“Apart from that one strange exception, no Senate has failed to confirm a nominee in the circumstances that face us now,” McConnell said, referring to Supreme Court Justice Abe Fortas, who served on the high court in the 1960s but resigned over ethics issues. “The historical precedent is overwhelming and it runs in one direction. If our Democratic colleagues want to claim they are outraged, they can only be outraged at the plain facts of American history.”
McConnell added that in 2016, Obama asked “Senate Republicans for an unusual favor that had last been granted nearly 130 years prior.”
The Kentucky Republican further highlighted that the Senate is merely responding to voters, noting that Senate Republicans expanded their majority in 2018 after the contentious Supreme Court confirmation of Brett Kavanaugh. Sen. Susan Collins is however facing a backlash this year from Democratic voters over her support for Kavanaugh and is currently trailing in the polls in her Senate race in Maine.

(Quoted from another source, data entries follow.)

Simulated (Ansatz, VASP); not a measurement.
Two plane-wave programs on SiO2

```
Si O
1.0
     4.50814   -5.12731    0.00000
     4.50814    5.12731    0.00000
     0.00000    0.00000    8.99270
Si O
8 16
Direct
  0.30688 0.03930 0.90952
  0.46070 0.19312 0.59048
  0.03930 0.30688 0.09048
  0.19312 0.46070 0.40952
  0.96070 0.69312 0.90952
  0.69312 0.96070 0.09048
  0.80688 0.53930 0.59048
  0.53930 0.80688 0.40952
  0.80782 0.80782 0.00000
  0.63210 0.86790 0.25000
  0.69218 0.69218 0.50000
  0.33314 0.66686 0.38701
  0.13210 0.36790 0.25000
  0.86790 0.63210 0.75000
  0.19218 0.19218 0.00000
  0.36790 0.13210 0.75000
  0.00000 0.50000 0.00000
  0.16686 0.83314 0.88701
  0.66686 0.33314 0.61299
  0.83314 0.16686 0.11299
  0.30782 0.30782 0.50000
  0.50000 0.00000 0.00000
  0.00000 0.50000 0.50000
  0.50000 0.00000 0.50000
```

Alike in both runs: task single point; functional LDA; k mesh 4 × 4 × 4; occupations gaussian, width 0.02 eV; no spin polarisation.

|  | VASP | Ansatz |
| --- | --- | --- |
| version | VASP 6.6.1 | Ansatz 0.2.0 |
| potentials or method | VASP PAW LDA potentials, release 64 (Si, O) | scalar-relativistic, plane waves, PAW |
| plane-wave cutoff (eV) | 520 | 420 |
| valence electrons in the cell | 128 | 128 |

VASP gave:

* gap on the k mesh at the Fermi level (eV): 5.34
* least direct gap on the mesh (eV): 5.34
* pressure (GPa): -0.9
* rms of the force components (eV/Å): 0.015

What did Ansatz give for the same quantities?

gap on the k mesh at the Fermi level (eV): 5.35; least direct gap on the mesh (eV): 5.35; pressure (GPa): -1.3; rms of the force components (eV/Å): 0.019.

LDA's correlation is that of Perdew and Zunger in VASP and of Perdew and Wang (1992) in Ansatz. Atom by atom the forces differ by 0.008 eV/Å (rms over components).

“Ironically, it was the Democratic leader who went out of his way to declare the 2018 midterms a referendum on the Senate’s handling of the Supreme Court,” McConnell said. “In his final speech before Kavanaugh was confirmed, he yelled over and over at the American people to ‘go vote!’ He told Americans to go elect senators based on how they’d approached their advice-and-consent duties over those weeks. Unfortunately for him, many Americans did just that.”
But Senate Minority Leader Chuck Schumer shot back on Monday, saying the majority leader and Senate Judiciary Chair Lindsey Graham (R-S.C.) are “making a mockery” of their previous position.
“Why not just come to the floor and say I’m going to do whatever is best for my political party, consistency be damned, reason be damned, democracy be damned,” Schumer said. “They know there is no reason, no reason, no argument, no logic to justify flipping your position 180 degrees and calling it some kind of principle. It is not.”
Republicans argue that Democrats in 2016 called for the confirmation of Garland during an election year, but Democrats say that with the Garland nomination Republicans set a new standard.
Since Ginsburg’s death on Friday, Graham, who is up for reelection, has faced a torrent of accusations of hypocrisy. The South Carolina Republican, who said he would not confirm a nominee during a presidential year in 2018 during the Kavanaugh confirmation, has since said he would in fact vote for a nominee during an election year. On Monday, he reiterated that he changed his mind after the ugly confirmation process for Kavanaugh, who faced allegations of sexual assault.
McConnell and Schumer’s dueling floor remarks are only the beginning in what’s expected to be a brutal Supreme Court fight. McConnell has repeatedly vowed that Trump’s nominee will receive a vote on the Senate floor, though he hasn’t specified whether the vote will take place before or after the election. Trump said Monday he will announce his pick Friday or Saturday.
Schumer said Monday that at no time in the Senate’s history have senators confirmed a Supreme Court nominee so close to a presidential election, which is just 43 days away.
McConnell, however, countered that the Senate has more than enough time to confirm Trump’s nominee, noting that Justice Sandra Day O’Connor was confirmed in 33 days. The confirmation process typically takes about 40 days.
There is little Democrats can do to stop the nomination from going through. So far, only two Senate Republicans — Collins and Lisa Murkowski of Alaska — said the Senate should wait until after the election. Sen. Mitt Romney (R-Utah), who has broken with Trump in the past and even voted to convict him during the impeachment trial, has not yet said where he stands on the confirmation.
But Democrats say if Republicans move forward they will fundamentally change the Senate as an institution.
“How can we trust each other if when push comes to shove, when the stakes are the highest, the other side will double-cross their own standards when it’s politically advantageous,” Schumer said. “Tell me how this would not spell the end of this supposedly great deliberative body.”